DETROIT - US-based supplier Visteon is transforming itself into a Third World manufacturer.
Ford Motor Co.'s former parts operation has emerged from its recent bailout as a leaner company that is betting its future on low-wage Mexican and Asian operations.
A new, lower-cost Visteon could pose a competitive threat to European suppliers with operations in the US ranging from electronics giant Robert Bosch to climate control supplier Behr.
In a confidential presentation, Visteon CEO Michael Johnston detailed an ambitious plan. His goal: Slash the company's average wage and benefit structure in North America to less than
$8 (nearly E6.70) an hour.
Currently Visteon's average North American wage is $17 an hour. Visteon workers in Mexico receive a wage and benefit package of about $3.25 an hour.
The draft copy of that report was obtained by Automotive News, Automotive News Europe's sister publication.
"After restructuring, we will have the most competitive North American footprint in the industry," according to the remarks in the report.
Automotive supplier analyst Craig Fitzgerald says Visteon's $8-an-hour wage-and-benefit target could be bad news for other Tier 1 companies with extensive US operations. "It could put pressure on them to move out of the United States," says Fitzgerald, a management expert at Plante & Moran, in Southfield, Michigan.
To help Visteon, Ford will take back the 23 operations from the supplier. This will leave Visteon with 120 factories around the world - and just 19 in the US.

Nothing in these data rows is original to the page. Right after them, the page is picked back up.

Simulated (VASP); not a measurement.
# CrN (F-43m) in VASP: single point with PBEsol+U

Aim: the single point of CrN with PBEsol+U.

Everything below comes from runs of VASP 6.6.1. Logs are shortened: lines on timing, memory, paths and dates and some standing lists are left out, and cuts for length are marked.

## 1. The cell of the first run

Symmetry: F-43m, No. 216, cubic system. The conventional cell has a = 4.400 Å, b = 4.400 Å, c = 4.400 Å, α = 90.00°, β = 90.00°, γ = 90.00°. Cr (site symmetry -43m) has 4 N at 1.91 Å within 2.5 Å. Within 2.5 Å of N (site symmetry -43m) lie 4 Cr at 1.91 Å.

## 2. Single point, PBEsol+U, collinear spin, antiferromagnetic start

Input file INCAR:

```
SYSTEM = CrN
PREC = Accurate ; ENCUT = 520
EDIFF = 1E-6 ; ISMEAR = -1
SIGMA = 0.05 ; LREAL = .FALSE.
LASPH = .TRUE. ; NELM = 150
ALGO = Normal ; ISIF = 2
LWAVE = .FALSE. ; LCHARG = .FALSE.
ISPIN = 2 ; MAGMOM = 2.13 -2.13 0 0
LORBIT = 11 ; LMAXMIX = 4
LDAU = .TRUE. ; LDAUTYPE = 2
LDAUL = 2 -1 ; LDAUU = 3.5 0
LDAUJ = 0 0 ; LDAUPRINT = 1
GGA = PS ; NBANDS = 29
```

Johnston now turns to Visteon's 14 plants in Mexico as the engine of growth in North America.
The Mexican factories make satellite radios, instrument clusters, family entertainment systems, instrument panels, heater cores, air conditioning and lighting.
With the Ford bailout, Johnston was handed a radically altered company. Before the rescue, Visteon relied on North America for 63 percent of its revenue, or $12.3 billion.
After the bailout, that dependence should drop to just 39 percent, or $4.6 billion. Visteon's global annual sales should shrink to $11.4 billion from $18.9 billion.